If the government used the same methodology today as it used back in, say, 1980, we’d see a much higher rate of inflation. Instead of the advertised 3.5%, it might be more like 12%. And if you do things like buy a house, rent an apartment, buy a new car, pay insurance premiums, enjoy a top-shelf cut of meat from the grocery store, etc.?

Well, you know what I mean. There’s plenty of sticker shock out there, awaiting the unwary shopper. Still, prices for some things are stable, if not declining.

Yes, the cost of car insurance is soaring, but the price of gasoline in your car is down at least a bit over the past two years. And crude oil, for example, sells at around $70 per barrel, which is a source of relief at the pump; although you may also have noticed that lower-cost petroleum somehow doesn’t seem to translate into cheaper airline tickets if you travel much and track those eye-popping prices.

Meanwhile, prices for many other goods actually are falling appreciably. Look at, say, consumer electronics like new laptop computers (one of which I just bought at a remarkably low number), or a large-screen television set, and much more.

But consider where these electronic devices are made…
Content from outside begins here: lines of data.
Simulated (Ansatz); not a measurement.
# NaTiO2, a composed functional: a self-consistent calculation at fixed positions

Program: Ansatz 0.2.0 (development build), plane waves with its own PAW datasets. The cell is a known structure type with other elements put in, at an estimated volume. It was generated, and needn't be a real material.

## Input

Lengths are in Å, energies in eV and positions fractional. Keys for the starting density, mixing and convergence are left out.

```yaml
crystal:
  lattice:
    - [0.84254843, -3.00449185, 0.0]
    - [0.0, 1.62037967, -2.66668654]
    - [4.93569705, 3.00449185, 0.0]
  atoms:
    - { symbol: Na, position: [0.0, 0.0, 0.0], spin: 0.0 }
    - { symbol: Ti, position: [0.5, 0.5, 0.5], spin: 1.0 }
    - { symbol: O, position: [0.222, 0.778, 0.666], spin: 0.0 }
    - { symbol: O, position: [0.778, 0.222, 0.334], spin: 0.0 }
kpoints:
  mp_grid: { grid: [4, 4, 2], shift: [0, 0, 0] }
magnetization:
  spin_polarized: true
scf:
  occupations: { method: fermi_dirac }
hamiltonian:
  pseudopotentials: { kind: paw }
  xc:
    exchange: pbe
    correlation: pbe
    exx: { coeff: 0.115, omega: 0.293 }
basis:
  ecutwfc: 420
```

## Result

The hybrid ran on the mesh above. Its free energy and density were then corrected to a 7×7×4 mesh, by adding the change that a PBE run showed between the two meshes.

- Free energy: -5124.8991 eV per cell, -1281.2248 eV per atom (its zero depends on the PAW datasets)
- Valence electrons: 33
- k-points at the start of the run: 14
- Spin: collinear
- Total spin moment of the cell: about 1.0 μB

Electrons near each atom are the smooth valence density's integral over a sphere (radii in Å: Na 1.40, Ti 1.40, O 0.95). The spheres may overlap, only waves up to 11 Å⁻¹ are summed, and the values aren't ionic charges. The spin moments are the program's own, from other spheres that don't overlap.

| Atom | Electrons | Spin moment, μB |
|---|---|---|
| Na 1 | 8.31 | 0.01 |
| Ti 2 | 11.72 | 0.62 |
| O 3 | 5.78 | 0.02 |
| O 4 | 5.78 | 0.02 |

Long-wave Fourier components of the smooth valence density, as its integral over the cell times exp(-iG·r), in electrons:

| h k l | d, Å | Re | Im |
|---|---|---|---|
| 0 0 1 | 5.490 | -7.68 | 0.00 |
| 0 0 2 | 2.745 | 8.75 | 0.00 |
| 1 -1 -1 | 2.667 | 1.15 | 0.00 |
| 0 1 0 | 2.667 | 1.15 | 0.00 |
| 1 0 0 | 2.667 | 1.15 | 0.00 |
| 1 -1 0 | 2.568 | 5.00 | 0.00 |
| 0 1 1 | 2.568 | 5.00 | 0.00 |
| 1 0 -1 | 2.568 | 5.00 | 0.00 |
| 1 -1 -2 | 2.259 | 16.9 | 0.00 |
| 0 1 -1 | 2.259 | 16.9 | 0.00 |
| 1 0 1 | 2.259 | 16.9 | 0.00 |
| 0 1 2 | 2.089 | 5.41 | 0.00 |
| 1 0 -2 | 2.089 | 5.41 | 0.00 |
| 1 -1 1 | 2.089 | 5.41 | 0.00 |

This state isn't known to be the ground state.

Those super-duper bargains on American shelves represent hard times in Asia. There, cutthroat competition and a general recession have forced companies and workers to scramble for every sliver of business and market share they can find. Many Asian firms are selling products at below production cost, just to keep the factories humming and avoid closure issues. Sure, it’s nice to have cheaper oil and low-cost electronics, but that’s not the be-all and end-all of growing the American economy. So, let’s move closer to home, where in Washington, D.C., the Federal Reserve still hints towards rate cuts.

You likely recall that the Fed cut rates this past September, an event that was widely celebrated.

But then, curiously, long-term rates actually rose across broader markets. Clearly, there’s a disconnect between what the Fed PhDs want to accomplish, and what market makers and price discovery players foresee. In other words, many smart investors believe that inflation is not yet licked.

For many decades the Fed’s target rate for inflation has been 2%, although it’s difficult to fine-tune such things. Right now, inflation is well over that level, whether you take the government’s 3.5% number or the much higher ShadowStats calculation. And yet, again, the Fed is still cutting rates.

At the other end of the monetary spectrum, central banks across the world have bought gold in large amounts, certainly over the past two years. Part of it reflects seismic-level geopolitical competition, such as we have with fast-rising China where government, businesses and individuals all buy as much gold as they can find in dollars and yuan to pay for it.

Another angle is the global trend towards de-dollarization, and this is based on widespread foreign concerns over U.S. sanctions against governments, companies, banks and individuals who step out of line with Washington policymakers.

The most illustrative element of this point about sanctions is that, if the U.S. will sanction even nuclear-armed Russia, what chance do any other countries have?

Well, they simply keep their figurative mouth shut, exercise prudent self-interest, and default to buying gold with their dollar surpluses. Hence, despite a strengthening dollar, we have the yellow metal trading at around $2,700 per ounce.